For a long time I've been thinking about where my life is heading. Honestly IT work never felt like my calling to life. Computers have always been something I was good at, but as for loving what I did, it wasn't really IT that did that for me.
So I guess for a long time I've been considering a career change - I've investigated a post graduate teaching degree and thought about different jobs round the place.
Part of my thinking has been Bible college, but I didn't want to sign up for that just cause I wanted a change from my current career. Changing into ministry as a vocation is something you are called to, not something you just decide to do.
I went along to a Seminar on Vocational Ministry at Malyon College (the Baptist College in Brisbane) and learnt so much, right from that point I felt the call of God to actually jump into some form of study to head towards some type of vocational ministry. But as I wasn't enjoying work so much at the time I really wanted to be sure it was a call, not a reaction.
Thanks to all the people I talked to during the second half of 2008, and the time I spent at Malyon at open nights, and talking to lecturers and students really helped me make my decision.
So what will I be doing?
I've enrolled in a Masters of Divinity (MDiv) focusing on the pastoral stream - aimed at those wanting to be Baptist Pastors. Now I'm not 100% sure my goal is being a pastor at the end of this, but I know that God has given me that possibility. The most training I'd need to do would be to become a pastor so that's what I've enrolled for - if God calls me to chaplaincy, or mission during that time that may not need as much study I'll follow his lead then.
The MDiv is a 3 year full time course, however the first year of the MDiv is actually a Graduate Diploma of Divinity meaning that after 12 months I could stop studying and leave with a GradDip. I think that may have made the decision easier, knowing that I'm really only committing for 12 months, with another decision at the end of the year.
Obviously full time study and full time work don't mix, so yesterday I handed in my resignation. That changed everything. Suddenly my plans are all out in the open, and I've been explaining time and time again what I'm doing to everyone at work.
Also it means I can now write this blog post outlining what I'm up to. Out of respect for work I wasn't going to be typing about plans for leaving on a public forum before I'd let them know. Just being able to talk about it and having people now know what I'm doing makes it all feel so much more real.
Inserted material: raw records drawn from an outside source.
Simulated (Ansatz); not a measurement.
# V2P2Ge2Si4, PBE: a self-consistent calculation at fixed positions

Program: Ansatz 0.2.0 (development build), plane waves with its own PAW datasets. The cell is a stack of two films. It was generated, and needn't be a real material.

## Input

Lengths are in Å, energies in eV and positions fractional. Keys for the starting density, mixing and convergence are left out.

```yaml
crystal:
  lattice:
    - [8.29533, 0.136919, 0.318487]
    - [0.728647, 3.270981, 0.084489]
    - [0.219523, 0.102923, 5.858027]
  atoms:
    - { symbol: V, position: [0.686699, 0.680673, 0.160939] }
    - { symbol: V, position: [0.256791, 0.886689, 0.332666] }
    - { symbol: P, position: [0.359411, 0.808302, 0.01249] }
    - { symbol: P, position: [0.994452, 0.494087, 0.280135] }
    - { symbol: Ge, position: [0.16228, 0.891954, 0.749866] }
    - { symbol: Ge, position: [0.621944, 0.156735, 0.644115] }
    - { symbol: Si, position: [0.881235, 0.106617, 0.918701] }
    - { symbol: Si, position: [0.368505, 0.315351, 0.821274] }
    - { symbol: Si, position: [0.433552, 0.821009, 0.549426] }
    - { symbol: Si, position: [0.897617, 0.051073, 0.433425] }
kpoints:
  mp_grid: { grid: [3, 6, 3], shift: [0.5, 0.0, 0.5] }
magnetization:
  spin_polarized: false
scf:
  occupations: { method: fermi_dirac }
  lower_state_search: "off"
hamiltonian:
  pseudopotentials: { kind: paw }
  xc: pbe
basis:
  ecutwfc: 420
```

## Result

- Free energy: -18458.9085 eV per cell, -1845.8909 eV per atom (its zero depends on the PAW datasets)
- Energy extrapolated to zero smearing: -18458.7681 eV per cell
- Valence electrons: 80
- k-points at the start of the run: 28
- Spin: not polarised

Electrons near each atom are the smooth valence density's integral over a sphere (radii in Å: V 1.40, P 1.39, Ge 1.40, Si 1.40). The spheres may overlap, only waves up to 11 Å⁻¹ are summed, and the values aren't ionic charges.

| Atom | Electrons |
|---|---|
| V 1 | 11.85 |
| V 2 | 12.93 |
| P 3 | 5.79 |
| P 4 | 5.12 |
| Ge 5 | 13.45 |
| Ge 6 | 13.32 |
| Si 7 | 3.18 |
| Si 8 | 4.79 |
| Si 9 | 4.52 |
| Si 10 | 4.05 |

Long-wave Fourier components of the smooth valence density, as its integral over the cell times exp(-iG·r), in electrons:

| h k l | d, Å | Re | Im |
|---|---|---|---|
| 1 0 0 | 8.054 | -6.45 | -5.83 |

Honestly I don't really know where this all leads, I know that 2009 is probably gonna be the toughest year I've encountered so far. Quitting full time work, moving to full time study - my income will totally change, stretching my faith through learning and studying the word at a level I never have before - personally I know it's going to be a huge challenge. I almost have this feeling that God's going to use 2009 to break me - in the sense that he's going to use that to shine himself through me even more.
It will be good in the end I know... but I'd be lying if I didn't say that I'm a little nervous about what is ahead.
God is good - and thanks to you all for your help, I hope you'll join with me this year as I jump onto this totally new direction in my journey.